It was from his elder brother that Geoff took his interest in acting and throughout their careers there was the friendliest of competition between them. Curiously, although Pete had a head start, they made their first films almost simultaneously; Pete in the war film The Hell With Heroes and Geoff as Billy the Kid in Chisum.
Pete had undergone a gruelling training in a series of off-Broadway productions before taking the decision to move to Hollywood. The first film landed him a long-term contract with Universal but the studio used him predominately in their television productions, whereas Pete yearned more and more for movie parts. Apart from The Hell With Heroes, he completed only two other films: the comedy-drama A Time for Giving and an adventure shot in Spain, Cannon for Cordoba which stars George Peppard. But, despite his leaning towards movies, Pete was happy in the Alias Smith & Jones series: he was an outdoor person by nature and felt quite at home in the sometimes grim and demanding locations used. He owned a Jeep and would often head off into the wilds for the peace and solitude he could find there, away from the bustle of the Hollywood market-place.

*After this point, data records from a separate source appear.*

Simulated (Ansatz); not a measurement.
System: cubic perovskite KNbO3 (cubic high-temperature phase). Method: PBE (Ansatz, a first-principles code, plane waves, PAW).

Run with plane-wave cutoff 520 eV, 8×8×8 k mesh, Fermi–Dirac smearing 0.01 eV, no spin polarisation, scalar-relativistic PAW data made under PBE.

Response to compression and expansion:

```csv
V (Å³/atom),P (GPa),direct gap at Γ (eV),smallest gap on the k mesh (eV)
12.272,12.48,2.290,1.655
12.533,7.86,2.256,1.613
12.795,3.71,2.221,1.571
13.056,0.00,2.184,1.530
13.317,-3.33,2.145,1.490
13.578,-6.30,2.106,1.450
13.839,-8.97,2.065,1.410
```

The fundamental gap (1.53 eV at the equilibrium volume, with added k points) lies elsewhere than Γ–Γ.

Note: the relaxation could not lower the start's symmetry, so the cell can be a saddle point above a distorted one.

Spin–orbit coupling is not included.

Everyone agreed in the business that, with the series a huge success on both sides of the Atlantic, 1972 would be the Year of Pete Duel. But near the eve of that year he died in his West Hollywood home. Pinned to the wall, a telegram informing him that he had not got a seat on the Screen Actors Guild for which he had recently applied. Alias Smith & Jones continues first with him, for there were several episodes in the can, then with a replacement.